The Bible includes hundreds of rules for women, both explicit and implied, Old Testament and New. Women should dress modestly (1 Peter), submit to their husbands (Ephesians), and remove themselves from their communities while menstruating (Leviticus). The project is often funny—growing her hair out all year, as suggested in 1 Corinthians, has clearly been driving Evans crazy—but it has a point: All Christians pick and choose the parts of the Bible that suit them. The believers who emphasize the verse in which Paul says, "Women should remain silent in the churches," tend to dismiss the verse just a few chapters away in which he writes that "every woman who prays or prophesies with her head uncovered dishonors her head" as culturally specific. As Evans points out, it's "Biblical" for a man to take multiple wives, or for a father to sell his daughter to pay off debts.I highlighted that part towards the end because I never knew why women wore veils to church. And here I'm referring to the older generations. You'd be hard pressed to find any young women wearing veils to Sunday service.
Please excuse the picture I've included. It looks a little creepy but it's the only one I could find on such short notice.

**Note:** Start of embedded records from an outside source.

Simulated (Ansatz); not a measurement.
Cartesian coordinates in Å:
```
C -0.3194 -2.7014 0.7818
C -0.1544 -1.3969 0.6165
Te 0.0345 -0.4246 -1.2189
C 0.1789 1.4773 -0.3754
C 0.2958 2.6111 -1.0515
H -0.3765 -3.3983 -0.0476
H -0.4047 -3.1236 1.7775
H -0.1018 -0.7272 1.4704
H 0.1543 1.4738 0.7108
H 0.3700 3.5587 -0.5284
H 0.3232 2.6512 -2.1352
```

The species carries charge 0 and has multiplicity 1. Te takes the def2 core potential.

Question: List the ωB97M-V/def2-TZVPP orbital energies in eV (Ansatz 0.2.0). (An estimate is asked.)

One explanation for the use of a veil is that the head of a woman is man, and by using a veil, the woman expressed that she was "under the authority of her husband." I don't know how that makes sense since in rock-paper-scissors it would mean the total opposite. But I digress.
Over time, a woman's hair has come to take the place of the veil. As long as women have hair to cover their head, it's seen as a sign of respect towards the church. There must've been a lot of bald women back in the day for this to be handed down to the masses.
A wedding veil was used for different reasons, none of which apply to today's culture.